Hi everyone,
I am simulating some systems containing various amorphous polymers, and I immediately get “out of range atoms - cannot compute PPPM” errors with both “minimize” or “fix nve/limit” with parallelization. They both work without parallelization, although “fix nve/limit” is better. However, I would like to take advantage of parallelization, since my systems are quite big (>240k atoms).
While I know why this is happening (extremely bad initial geometry), due to the very nature of my systems, I cannot possibly fix the geometry manually in a humanly acceptable time.
Do you know why this happens only if I use parallelization? Please excuse me if this has already been addressed in another thread or in the docs, but I have not been able to find this information on my own.
I attach the output of “lmp_mpi -h”.
Best,
Paolo
PS
I normally use “mpirun”, my machine can handle max. 6 parallel tasks. After some ~10K steps of “fix nve/limit” I am usually able to restart with parallelization.
I define the system by using “region”, “create_box”, “molecule” and then “create_atoms” command with the “random” option.
lmp.h (10.4 KB)
There are two main approaches I have used to set up an initial configuration of amorphous polymers. The first is using lj/cut/soft, which slowly “turns on” the interactions with a soft core while maintaining the desired polymer conformations. The second, more complicated method is to simulate a single chain in a smaller box, then replicate that box and push the chains together with fix deform or npt.
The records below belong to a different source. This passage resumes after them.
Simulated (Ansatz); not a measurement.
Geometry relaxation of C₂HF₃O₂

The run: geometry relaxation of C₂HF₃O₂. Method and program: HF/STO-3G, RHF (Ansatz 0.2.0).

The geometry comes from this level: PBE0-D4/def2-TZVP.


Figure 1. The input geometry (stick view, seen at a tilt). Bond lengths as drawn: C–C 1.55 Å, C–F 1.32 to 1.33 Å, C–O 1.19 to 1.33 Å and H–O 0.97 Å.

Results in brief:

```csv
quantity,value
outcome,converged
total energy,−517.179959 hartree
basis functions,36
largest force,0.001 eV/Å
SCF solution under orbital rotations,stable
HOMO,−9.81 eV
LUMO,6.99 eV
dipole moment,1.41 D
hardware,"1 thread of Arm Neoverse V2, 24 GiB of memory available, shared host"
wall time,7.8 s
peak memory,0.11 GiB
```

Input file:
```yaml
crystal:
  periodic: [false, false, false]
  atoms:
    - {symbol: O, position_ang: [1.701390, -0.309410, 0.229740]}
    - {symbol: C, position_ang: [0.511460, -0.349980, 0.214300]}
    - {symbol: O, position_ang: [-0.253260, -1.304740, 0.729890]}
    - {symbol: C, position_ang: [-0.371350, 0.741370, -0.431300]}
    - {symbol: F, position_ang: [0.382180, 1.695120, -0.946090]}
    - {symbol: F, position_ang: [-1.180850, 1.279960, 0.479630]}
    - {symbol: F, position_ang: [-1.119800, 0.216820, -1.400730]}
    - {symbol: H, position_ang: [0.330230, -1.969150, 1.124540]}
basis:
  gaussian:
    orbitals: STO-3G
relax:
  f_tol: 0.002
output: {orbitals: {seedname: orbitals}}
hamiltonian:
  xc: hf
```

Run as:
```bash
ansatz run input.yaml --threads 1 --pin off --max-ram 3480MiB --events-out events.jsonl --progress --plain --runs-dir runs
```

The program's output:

Generally I prefer the first method, though I still wouldn’t start with the desired final density. You need to give the polymers some room to uncross themselves.
Additionally, I wouldn’t use PPPM when finding the initial configuration. At best, it’s just wasted computation, as the pairwise potentials dominate.
2 Likes
Thank you very much, Micheal! This is very useful.
I had already thought of the replication strategy but it didn’t entirely fit my needs at the time.
By the way, I did not specify this but I am already starting with a lot less than the desired density. The geometry is still bad because some of these polymers are extremely long and the probability of overlapping atoms is still significant even with large boxes. That is why the approach with “fix nve/limit” is working.
But do you (or anyone who is reading) know why this command works only with 1 task and not with MPI?
Unfortunately I don’t know the cause. It may be a bad combination with long-range electrostatics, so I suggest trying nve/limit in parallel without PPPM to help with debugging. Though, with lj/cut/soft, you can simply use nve.
1 Like
You are creating huge forces when your polymer atoms are in close contact. Those will lead to large velocities and those to large displacements. The procedure in the PPPM algorithm is much more sensitive to excessive atom displacement than simple pairwise potentials and when running in parallel your are creating more surfaces that matter and thus increase the probability of some atoms being displaced too far.
As @Michael_Jacobs already mentioned using a cutoff only pair style for the initial equilibration is the smart approach here. It is much faster and the difference in accuracy doesn’t matter. In fact, if your system is problematic, using initially a soft pair style with fix adapt to gradually “turn on” the pairwise interactions is the way to go. Please see examples/micelle
for a minimal demonstration. Using minimization and fix nve/limit is not sufficient in complex cases to properly unoverlap molecules.
1 Like
@Michael_Jacobs @akohlmey
Thank you both very much for sharing your expertise, and for doing it so promptly!